GoogleCloudPlatform / bigquery-utils

Useful scripts, udfs, views, and other utilities for migration and data warehouse operations in BigQuery.
https://cloud.google.com/bigquery/
Apache License 2.0
1.07k stars 269 forks source link

Export data as protocol buffer does not work for more than one field #396

Closed sanimesa closed 1 month ago

sanimesa commented 5 months ago

I tried the example from the documentation which has a STRUCT<STRING, BIGNUMERIC> and it does not produce anything For a single string field, the UDF does return values.

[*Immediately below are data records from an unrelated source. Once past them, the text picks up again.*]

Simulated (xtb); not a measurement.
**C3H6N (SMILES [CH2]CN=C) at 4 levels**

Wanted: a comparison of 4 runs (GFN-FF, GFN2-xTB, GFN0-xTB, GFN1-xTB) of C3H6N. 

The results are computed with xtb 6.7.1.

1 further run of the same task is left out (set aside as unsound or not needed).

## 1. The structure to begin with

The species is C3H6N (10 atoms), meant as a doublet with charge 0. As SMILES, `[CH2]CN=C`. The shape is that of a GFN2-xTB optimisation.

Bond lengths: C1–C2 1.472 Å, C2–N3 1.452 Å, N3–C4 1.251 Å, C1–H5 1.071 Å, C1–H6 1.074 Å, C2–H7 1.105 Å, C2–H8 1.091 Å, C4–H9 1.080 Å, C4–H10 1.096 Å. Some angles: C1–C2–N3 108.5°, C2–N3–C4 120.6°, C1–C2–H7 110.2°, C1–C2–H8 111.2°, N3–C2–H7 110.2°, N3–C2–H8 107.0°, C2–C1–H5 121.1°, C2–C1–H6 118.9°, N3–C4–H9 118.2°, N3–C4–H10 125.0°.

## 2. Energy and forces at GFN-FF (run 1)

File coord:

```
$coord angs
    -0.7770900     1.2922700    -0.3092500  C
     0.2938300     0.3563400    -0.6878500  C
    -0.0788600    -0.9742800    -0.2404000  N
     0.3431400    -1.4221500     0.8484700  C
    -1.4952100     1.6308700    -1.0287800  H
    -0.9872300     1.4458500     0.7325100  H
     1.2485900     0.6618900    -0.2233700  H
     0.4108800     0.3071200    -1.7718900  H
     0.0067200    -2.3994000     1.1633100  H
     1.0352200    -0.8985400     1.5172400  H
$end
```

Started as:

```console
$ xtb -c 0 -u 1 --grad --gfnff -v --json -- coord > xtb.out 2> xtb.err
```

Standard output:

This is the proto file I used:

syntax = "proto3";

package dummypackage;

message DummyMessage {
  string word = 1;
  int64 num_word_count = 2;
}

The UDF:

CREATE OR REPLACE FUNCTION
  dev.toMyProtoMessage(input STRUCT<field_1 STRING, field_2 INT64>)
  RETURNS BYTES
    LANGUAGE js OPTIONS ( library=["gs:/xxxxxx/bigquery-udf/pbwrapper.js"]
) AS r"""
let message = pbwrapper.setup("dummypackage.DummyMessage")
return pbwrapper.parse(message, input)
  """;

Thanks.

ron-gal commented 1 month ago

Hey @sanimesa ! Sorry for the delayed response. When you have a proto with fields word and num_word_count, the STRUCT should have fields with names word and numWordCount to match it. If the names don't match, the pbwrapper.parse call won't work. To get the appropriate field names, you can use this trick:

CREATE OR REPLACE FUNCTION
  test.toMyProtoMessage(input STRUCT<dummyField STRING>)
  RETURNS STRING
  LANGUAGE js OPTIONS ( library=["gs://###/pbwrapper.js"] ) AS r"""
let message = pbwrapper.setup("dummypackage.DummyMessage")
return JSON.stringify(message)
  """;
SELECT
  test.toMyProtoMessage(STRUCT(word)) AS protoResult,
FROM
  `bigquery-public-data.samples.shakespeare`
LIMIT
  1;
afleisc commented 1 month ago

Going to close this issue as @ron-gal provided a solution, please follow up if needed!